Japan Airlines (JAL) launched its first Gogo-equipped flights in the second quarter of 2014. Photo: Gogo.
“I still believe there is substantial increase by multiples of the average revenue per aircraft that will be a function of engaging every passenger over time, the crew, and all the aircraft components, navigation systems, the brakes, on and on. We cannot just think about this business as Internet sessions to passengers,” said Small, responding to a question about the newly launched Delta Vision service, which uses an onboard aircraft server to stream content directly to each passenger’s Personal Electronic Device (PED). 
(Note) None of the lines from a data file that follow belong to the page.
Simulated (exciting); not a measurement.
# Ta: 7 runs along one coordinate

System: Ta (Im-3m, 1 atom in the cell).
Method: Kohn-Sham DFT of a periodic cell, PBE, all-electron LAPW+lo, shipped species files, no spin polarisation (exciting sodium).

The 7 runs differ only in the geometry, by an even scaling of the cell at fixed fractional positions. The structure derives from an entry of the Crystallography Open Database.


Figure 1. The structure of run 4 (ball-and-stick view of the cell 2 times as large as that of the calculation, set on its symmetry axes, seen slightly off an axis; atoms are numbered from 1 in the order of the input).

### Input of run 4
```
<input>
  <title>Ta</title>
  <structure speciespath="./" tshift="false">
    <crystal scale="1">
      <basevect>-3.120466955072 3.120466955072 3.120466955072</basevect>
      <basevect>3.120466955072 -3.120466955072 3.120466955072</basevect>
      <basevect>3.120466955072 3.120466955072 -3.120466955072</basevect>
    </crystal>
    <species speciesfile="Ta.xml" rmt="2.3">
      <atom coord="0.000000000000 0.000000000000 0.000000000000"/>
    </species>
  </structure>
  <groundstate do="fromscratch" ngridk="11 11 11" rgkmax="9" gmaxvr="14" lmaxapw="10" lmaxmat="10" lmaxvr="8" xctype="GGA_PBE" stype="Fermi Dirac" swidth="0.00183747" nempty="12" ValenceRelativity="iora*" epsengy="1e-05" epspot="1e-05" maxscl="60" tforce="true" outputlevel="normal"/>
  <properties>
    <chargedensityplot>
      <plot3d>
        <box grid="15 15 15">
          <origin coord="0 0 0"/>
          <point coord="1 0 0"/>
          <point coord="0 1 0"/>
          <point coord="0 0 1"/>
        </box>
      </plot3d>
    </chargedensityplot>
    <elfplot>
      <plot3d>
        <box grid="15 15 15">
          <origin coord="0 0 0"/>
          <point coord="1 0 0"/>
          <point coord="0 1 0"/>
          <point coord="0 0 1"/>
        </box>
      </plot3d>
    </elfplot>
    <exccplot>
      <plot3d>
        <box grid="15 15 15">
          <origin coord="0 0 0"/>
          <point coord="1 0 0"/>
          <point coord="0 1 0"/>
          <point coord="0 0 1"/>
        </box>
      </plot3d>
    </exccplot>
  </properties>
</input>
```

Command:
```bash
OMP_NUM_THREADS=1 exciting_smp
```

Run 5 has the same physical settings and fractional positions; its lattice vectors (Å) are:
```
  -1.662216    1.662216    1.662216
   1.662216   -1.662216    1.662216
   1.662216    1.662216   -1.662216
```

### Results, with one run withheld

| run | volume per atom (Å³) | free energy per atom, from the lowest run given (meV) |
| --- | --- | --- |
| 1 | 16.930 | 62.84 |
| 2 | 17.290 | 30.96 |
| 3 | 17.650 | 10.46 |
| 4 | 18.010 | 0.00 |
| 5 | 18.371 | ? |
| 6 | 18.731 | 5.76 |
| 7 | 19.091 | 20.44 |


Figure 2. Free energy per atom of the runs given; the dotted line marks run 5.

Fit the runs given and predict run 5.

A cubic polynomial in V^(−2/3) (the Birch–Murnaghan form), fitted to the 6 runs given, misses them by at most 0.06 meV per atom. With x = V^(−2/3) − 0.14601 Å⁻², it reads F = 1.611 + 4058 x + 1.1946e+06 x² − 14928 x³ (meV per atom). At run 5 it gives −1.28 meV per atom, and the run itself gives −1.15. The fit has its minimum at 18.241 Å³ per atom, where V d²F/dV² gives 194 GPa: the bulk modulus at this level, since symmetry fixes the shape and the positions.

The service does not use Internet connectivity, which has analysts curious as to how Gogo would leverage a service that is the opposite of its main connectivity-based product line. According to the company, this is a new concept that Gogo is using to essentially entice more passengers to use its paid in-flight Wi-Fi services. Delta Studio is the first service using this model across more than 800 aircraft, using Gogo’s ACPU-2 airborne server which features is supported by a Layer 2/3 gigabit Ethernet switch, avionics discretes and onboard Wi-Fi radio. 
“It marks a shift in how Gogo delivers its product. This is Gogo’s first B-to-B version of its IFE platform which allows Delta and others to build customized experiences for its passengers,” said Small. “Anything that engages the passengers at the portal will lead to increased take rates across the board. You could argue the opposite that new services cannibalize the existing service, but I think we have a lot of leverage to control that should it happen. I think the odds are totally in our favor that stimulating engagement is going to be good for everything.”
Small said Gogo’s current focus is on moving beyond its status a year ago as a business-to-consumer (B-to-C) company that was only based in North America, to a business-to-business (B-to-B) company with more international penetration. During the second quarter Gogo took some steps toward that goal, by launching its services on its first commercial flights outside of North America with Japan Airlines (JAL) and Delta International. Gogo also received regulatory approval to start providing Ku-band satellite connectivity service for aircraft flying over the eastern and western regions of Russia. 
Another example of Gogo’s focus on innovation and moving beyond “passenger Internet sessions,” as Small noted, is the expansion of its services for business aviation. Gogo Cloud — a wireless content delivery network — is now installed at 10 Fixed Based Operations (FBOs) throughout North America. The service was first launched in 2013, and allows Gogo Vision customers to automatically receive the latest content updates when they arrive at a Gogo Cloud facility, such as an FBO or General Aviation (GA) airport. Gogo Cloud uses Aircell’s UCS 5000 system to automatically connect to the aircraft Wi-Fi signal and facilitate a complete content update without any manual intervention from the flight crew. Smalls wants to expand Gogo Cloud to “provide a nationwide content delivery network for business aviation.”
Gogo is also focusing on making all of its business aviation terminals Future Air Navigation Systems (FANS) compliant by the end of 2014. 
“FANS ready solutions apply to the business aviation market and part of our operational apps package for commercial aircraft. Gogo is now well positioned to take advantage of what we believe will be an increase in the demand for NextGen safety services in the global aviation industry,” said Small. “FANS over Iridium is a great example of how Gogo leverages its engineering talent across business and commercial aviation. We developed FANS over Iridium for business aviation, and we’ll be doing that for commercial as well.” 
Regarding connectivity itself, Gogo is still focusing heavily on improving in-flight connection speeds. The company purchased a Boeing 737-500, which it will use to start flight testing its 2KU and Ground to Orbit (GTO) IFC solutions in early 2015. Both 2KU and GTO are expected to eventually be capable of delivering in-flight connection speeds greater than 100 megabits per second (Mbps), an enormous increase from the ATG-4 service that Gogo rolled out last year, which provides a 9.8 Mbps connection speed.

Overall, Gogo had a strong performance during the second quarter with $99.5 million in revenue, a 25 percent year over year increase.